How to support victims of domestic abuse
Dozens of crucial programs meant to help victims of domestic and sexual violence face uncertain, worrisome futures because of the partial government shutdown.
The Violence Against Women Act, regarded as an important tool to provide services for victims of domestic abuse, was supposed to be continued for another five years by September.
Instead, the law was extended only until Dec. 7, then to Dec. 21, when the shutdown was triggered by a disagreement between President Donald Trump and members of Congress over funding for a U.S.-Mexico border wall. That dispute stalled spending legislation affecting nine Cabinet agencies, including the Justice Department, which administers the act.

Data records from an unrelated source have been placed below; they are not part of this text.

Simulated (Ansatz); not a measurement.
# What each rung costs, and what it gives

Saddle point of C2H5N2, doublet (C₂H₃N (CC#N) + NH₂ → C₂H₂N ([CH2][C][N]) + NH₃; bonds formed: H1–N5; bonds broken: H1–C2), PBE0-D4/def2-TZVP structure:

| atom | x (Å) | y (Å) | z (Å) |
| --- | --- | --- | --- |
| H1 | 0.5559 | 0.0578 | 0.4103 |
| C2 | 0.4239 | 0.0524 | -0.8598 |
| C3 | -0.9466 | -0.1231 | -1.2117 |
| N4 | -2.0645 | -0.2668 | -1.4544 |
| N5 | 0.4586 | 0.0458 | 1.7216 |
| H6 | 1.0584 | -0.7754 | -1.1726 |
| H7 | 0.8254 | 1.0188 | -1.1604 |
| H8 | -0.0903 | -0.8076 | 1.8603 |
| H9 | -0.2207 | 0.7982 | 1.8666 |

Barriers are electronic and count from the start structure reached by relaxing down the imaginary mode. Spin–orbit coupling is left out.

The shutdown means it will likely take longer for local communities and Native American tribes — which have already been approved to receive grants under the act — to actually withdraw the funds to help with domestic violence programs.
The act funds free rape exams, strengthened federal penalties against repeat sex offenders, training for law enforcement on responding to sexual and domestic violence incidents, such as identifying victims at serious risk, and the creation of the National Domestic Violence Hotline and the Office on Violence Against Women in the Department of Justice.
The lapse also means additional funding to provide temporary housing to those victims will likely take longer.
And it means nonprofit organizations like the Asian Pacific Institute on Gender Based Violence, which helps victims who don’t speak English understand what help is available to them, will have to wait longer for a funding source meant to provide those services to more victims.
More than $7 billion in grants has been allotted to help victims since the law was enacted in 1994.
The Senate last month passed a budget that continued Violence Against Women Act funding into February, but the bill failed to pass the House after Trump said he wouldn’t sign it. Democratic leaders in the Congress that convenes Thursday plan to push a budget similar to the Senate version, which would keep the act funded through Sept. 30. That bill does not include the level of funding Trump has said he wants for the border wall.
It’s an issue that shouldn’t even be an issue, advocates say,. They’re frustrated why the act can’t be continued for five years, instead of lurching ahead.
Broad coalitions on both sides pushing for changes have made it difficult to get a bill everyone can agree on, said Senate Judiciary Committee Chairman Chuck Grassley, R-Iowa, one of the panels charged with writing the act.
“If you went with our more conservative approach, you lose Democrats, and vice versa,” Grassley said. “You get close sometimes, then someone wants to add something else.”
This year, the changes advocates wanted were in a bill spearheaded by Rep. Sheila Jackson Lee, D-Texas. It would have expanded protections to Native American tribes, kept convicted domestic abusers and stalkers from having legal access to firearms, expanded economic security and housing opportunities to survivors of domestic violence and created more education and prevention programs.
Supporters, including the National Organization for Women, saw these as modest changes.
The bill had 181 cosponsors, all Democrats, and was never considered in committee. Some Republicans saw Second Amendment issues with that bill, according to Rep. Elise Stefanik, R-New York, who signed a letter with 45 other Republicans in September calling on House leadership to reauthorize the law.
“I believe it needs to be reauthorized permanently, so we’re working on that,” Stefanik said, adding she believed there would be more specifics on changes later this year.
Sen. Dianne Feinstein, D-California, top Senate Judiciary Committee Democrat, said she didn’t believe the short-term extensions were enough. She promised to re-introduce a bill like Jackson Lee’s in the new Congress, and had hope a long term bill could be passed next year, when the House will be controlled by Democrats.
“We need to do more to keep weapons out of the hands of domestic abusers and protect Native American women, half of whom will experience domestic violence in their lifetime,” Feinstein said.
It’s not the first time the act has stalled over changes advocacy groups have called “modest.”
When the law was being reconsidered in 2012, conservatives objected to protections applying to same-sex couples and to provisions allowing battered undocumented immigrants to claim temporary visas. The act wasn’t reauthorized until 2013, when the provision for same-sex couples was included but not the one giving temporary visas to undocumented immigrants.